Creating A Snowmaking Machine — Let It Melt, Let It Melt, Let It Melt
One of the problems with all of the artificial materials in use early on is that you couldn’t see that snow melt.
“If someone walked in from the snow in their coat into a house, the snow would never change on their shoulders or eyelashes,” White said.
This was especially a problem when it came to closeups, making it impossible to convincingly film someone fresh in from the snow. So Warner Bros. technical director Louis Geib wanted to figure out how to manufacture “real” snow that could deliver those effects.
His solution: creating the first known snowmaking machine. It used three rotating blades, shaving a 400-pound block of ice and propelling the tiny pieces of shaved ice through the air.
“I was expecting to discover an entrepreneurial ski resort owner, and I found a guy on a backlot in Hollywood,” White said.
It was most often used to help deliver film-ready melting snow, first in 1934’s As the Earth Turns. A bonus for the movie’s child actors: it even allowed them to make snowballs, though they would all quickly melt under the hot film lights. (The snowballs, not the child actors. Though it was probably pretty warm.)
That invention was also embraced by Los Angeles in the years after, including holding a Christmas festival where they used the machine to make it snow on several blocks of the city. Movie studios started their own snow services, taking the show on the road and offering the ability to create a California winter wonderland. It was even used to hold skiing competitions at Los Angeles Memorial Coliseum — though, despite the normally sunny locale, one of those early skiing competitions ended up being rained out due to a rare L.A. storm ruining the snow.
“We could have had them skiing down asbestos, I suppose,” White quipped.
It’s A Wonderful Crunch
Later in the 1930s, Hollywood studios introduced refrigerated sound stages that made it more common to work with actual snow and ice. Frank Capra made 1937’s Lost Horizon with a whole lot of fake snow. They shot it in an ice house in downtown L.A., with temperatures around 100 degrees outside while they kept it a frosty 25 inside, according to Arnold. But the temperatures were hard on the cameras, causing them to freeze — they had to cover the cameras with blankets and use lubricants to try to protect them in the harsh conditions as snow machines cranked out snow. And he resorted to plaster models painted white, rear projection shots, and stock footage from other films to complete the effect.
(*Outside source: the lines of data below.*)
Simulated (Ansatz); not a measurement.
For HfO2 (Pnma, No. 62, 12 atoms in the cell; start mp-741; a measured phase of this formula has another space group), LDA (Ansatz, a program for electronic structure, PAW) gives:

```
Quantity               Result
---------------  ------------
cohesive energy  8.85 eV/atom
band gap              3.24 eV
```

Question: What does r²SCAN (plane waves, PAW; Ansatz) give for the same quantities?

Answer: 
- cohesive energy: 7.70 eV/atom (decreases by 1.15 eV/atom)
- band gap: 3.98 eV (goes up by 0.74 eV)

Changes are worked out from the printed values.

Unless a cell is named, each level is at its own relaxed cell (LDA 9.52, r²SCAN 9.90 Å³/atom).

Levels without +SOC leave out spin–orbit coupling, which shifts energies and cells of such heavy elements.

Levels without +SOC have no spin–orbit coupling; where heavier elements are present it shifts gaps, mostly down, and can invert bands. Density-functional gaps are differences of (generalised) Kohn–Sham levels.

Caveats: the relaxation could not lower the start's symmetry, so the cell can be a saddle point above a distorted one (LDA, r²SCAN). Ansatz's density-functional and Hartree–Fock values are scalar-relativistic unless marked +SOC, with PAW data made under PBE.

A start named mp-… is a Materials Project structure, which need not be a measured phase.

You would need snow machines, along with other exotic materials, to create just the right look for different films. And these innovations didn’t eliminate the use of other materials, including asbestos — it was used to provide snow for classics like 1939’s The Wizard of Oz and 1941’s Citizen Kane, according to the Motion Picture Academy, and was even sold as holiday home decor in the late 1940s and '50s, according to Snopes and Asbestos.com.
One problem that remained while creating a beautiful white landscape, especially when utilizing the popular bleached cornflakes: realism while avoiding the sound of crunching snow underfoot. Trying to avoid that led to some hazardous innovations along the way, according to White.
“The big problem with cornflakes is that they were loud,” Arnold said. “When they’re on the ground, they’re crunchy when you walk in them. You [also] can’t make footprints or tire prints in them, so there was a lack of realism there.”
Scenes that featured dialogue but had cornflakes falling all around the actors would need to be re-dubbed. That’s why, when Capra knew he needed to shoot important dialogue scenes for It’s A Wonderful Life in heavy falling snow (nine years after Lost Horizon), he directed special effects artist Russell Shearman to find him a solution. Along with other members of the RKO special effects department, they created a new concoction that included foamite (a substance used in fire extinguishers), soap flakes, water, and sugar, allowing for a quiet snowfall.
“They shot it out of canisters at a high pressure, and they had these massive fans above the set that were designed to be virtually silent,” Arnold said.
When we first think of It’s A Wonderful Life, I think most of us tend to first think of the image of George Bailey, running through the streets of Bedford Falls, shouting ‘Merry Christmas’ in the snow, as the snow is falling and there’s snow all over the ground.
They could move the fans to direct the snow where they wanted, and could even vary it from soft, gentle snow to hard, wind-driven snow.
“I think it really is important as a part of the storytelling in that film,” Arnold said. “When we first think of It’s A Wonderful Life, I think most of us tend to first think of the image of George Bailey, running through the streets of Bedford Falls, shouting ‘Merry Christmas’ in the snow, as the snow is falling and there’s snow all over the ground.”
And if you turn on the movie this holiday season, you’ll notice that the first image after the opening credits is snow, the camera moving through the town in a hard snowfall to create this world. Flashbacks put Christmas in the background for a bit, but when it comes back, the snow does too. And when George Bailey finds himself in an alternate world where he was never born, the snow stops — and starts again when he’s at the bridge as he comes back.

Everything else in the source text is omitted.